No other number, complex, vector, matrix, whatever, has this nonsensical property. — Devans99

I repeat, you can say that about ANY other kind of number that has a unique property others don't have. It's not a contradiction so the repeated claims you made that it was contradictory are just false. Weird is not the same as false, neither is unexpected, nor is counterintuitive.

But maths has defined a number that behaves non-numerically... we can at least agree that such ‘numbers’ are not to be used in the physical sciences?

It doesn't behave non-numerically, that doesn't make sense. The normal operations can be performed with such numbers, but that doesn't mean you'll get the results you would expect with finite numbers. And the reason is clear: Because you're dealing with a different type of number.

Whether such numbers have any place in science is an empirical matter, not an a priori one.

But maths has a responsibility to make sure it clearly communicates concepts to its end users.

Actual Infinity need to come with a health warning:

- This is a conceptual concept only
- Applying it to the real world is nonsense
- It is logically inconsistent with the rest of maths and common sense (see Hilberts Hotel)

But maths has a responsibility to make sure it clearly communicates concepts to its end users. — Devans99

It does. Literally every mathematician and any maths student paying attention knows the things I'm saying.

Actual Infinity need to come with a health warning:

1) This is a conceptual concept only
2) Applying it to the real world is nonsense
3) It is logically inconsistent with the rest of maths and common sense (see Hilberts Hotel) — Devans99

#1 is not known to be true and previous examples were given of it possible being false.
#2 is the same as before.

#3 is just stupid. It's not logically inconsistent at all, stop saying things you've been rebutted on and refuse to give real evidence of. I don't care about common sense, we don't deal with infinity in common matters so why should I apply it to the mathematics of infinity? Hilbert's Hotel is not a contradiction. No one thinks the scenario described can actually occur. The process of moving hotel guests around is a temporal process that operates at finite speeds. We only have a finite amount of material, we can only create finite structures at finite rates over a period of time. Obviously it's never going to terminate for those reasons. None of those things are true of mathematical operations involving infinite sets.

A hotel which is completely full, an infinite number of new guests show up and they are all accommodated by the magic of infinity.

Magic is the key word. How did such a concept find its way into maths? I think it’s historical and relates to our original concept of God - God is omnipotent so must be able to do anything, including the Actually Infinite, so they were thinking.

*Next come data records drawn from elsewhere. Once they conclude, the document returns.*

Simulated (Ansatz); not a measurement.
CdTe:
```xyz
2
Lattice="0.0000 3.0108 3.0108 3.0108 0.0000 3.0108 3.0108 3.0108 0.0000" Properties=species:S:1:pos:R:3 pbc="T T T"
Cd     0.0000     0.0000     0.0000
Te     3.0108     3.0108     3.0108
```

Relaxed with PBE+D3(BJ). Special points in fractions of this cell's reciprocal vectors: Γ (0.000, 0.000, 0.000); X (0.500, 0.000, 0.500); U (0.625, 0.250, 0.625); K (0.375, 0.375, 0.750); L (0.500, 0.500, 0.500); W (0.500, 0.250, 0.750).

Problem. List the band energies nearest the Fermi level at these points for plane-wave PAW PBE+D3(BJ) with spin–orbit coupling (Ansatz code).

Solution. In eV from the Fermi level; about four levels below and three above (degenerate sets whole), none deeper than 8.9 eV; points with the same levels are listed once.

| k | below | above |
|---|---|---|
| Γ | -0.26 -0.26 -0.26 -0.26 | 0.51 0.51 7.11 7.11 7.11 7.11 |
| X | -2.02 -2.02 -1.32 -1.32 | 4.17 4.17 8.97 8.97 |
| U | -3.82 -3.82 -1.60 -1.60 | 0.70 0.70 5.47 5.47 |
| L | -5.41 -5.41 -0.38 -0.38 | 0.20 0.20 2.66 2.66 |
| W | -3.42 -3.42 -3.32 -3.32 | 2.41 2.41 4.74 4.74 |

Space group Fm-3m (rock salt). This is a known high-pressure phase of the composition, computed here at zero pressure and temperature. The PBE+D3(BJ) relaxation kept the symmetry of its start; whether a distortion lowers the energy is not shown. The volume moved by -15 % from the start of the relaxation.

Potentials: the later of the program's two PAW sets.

However it happened we are left with pure and applied math containing spiritualism.

Whatever man, I've said my piece in this thread as many times as I feel like doing anymore. Responses that it's magic or that it's contradictory or that it's nonsense aren't good responses when those declarations are only at best backed up by using definitions besides the actual definitions mathematicians use.

So... I'll leave you to it.

It doesn't behave non-numerically, that doesn't make sense. The normal operations can be performed with such numbers, but that doesn't mean you'll get the results you would expect with finite numbers. And the reason is clear: Because you're dealing with a different type of number.

It's not true that the "normal operations" can be performed with transfinite numbers. Analogous operations can be defined, but the are not the SAME operation. The fact that transfinite numbers have mathematical properties has no bearing on whether or not they have a referent in the real world - mathematics deals with lots of things that are pure abstraction with no actual referent (look into abstract algebra).

So... I'll leave you to it. — MindForged

A wise decision!

- Actual Infinity is larger than any other number — Devans99

Only in the sense that infinity is larger than any finite number. Otherwise, it is not true.

- Actual infinity plus one is larger than actual infinity

Only in the sense that some specific infinite number plus one is larger than that specific infinite number.

For example, the set of even natural numbers S = {2, 4, 6, ...} plus 1 equals {2, 4, 6, ..., 1}. Clearly, these two sets aren't equal. The resulting set has a greater number of elements than the set S.

- Hence there is no number larger than all other numbers

Which does not follow. An infinite number is a number that is larger than any finite number. An infinite number is not larger than any infinite number.

infinite number is a number that is larger than any finite number. An infinite number is not larger than any infinite number — Magnus Anderson

- So I have infinity X and a copy X’.
- I add one to X
- then X > X’ by common sense

Not sure this is much better:

- There is an number X such that X > all N
- X+1 > X
- There is no such number

The problem, as you pointed out above, with the preceding argument is that there are two sorts of numbers involved; finate numbers following the normal rules and infinite numbers in an illogical world of their own.

I think the math is frankly nonsense, how can we operate with two types of different numbers one of which is defined only axiomatically, does not exist in reality, obeys different counter intuitive rules and leads to contradictions?

Cantor's Paradox
‘The set of all sets is its own power set. Therefore, the cardinal number of the set of all sets must be bigger than itself.’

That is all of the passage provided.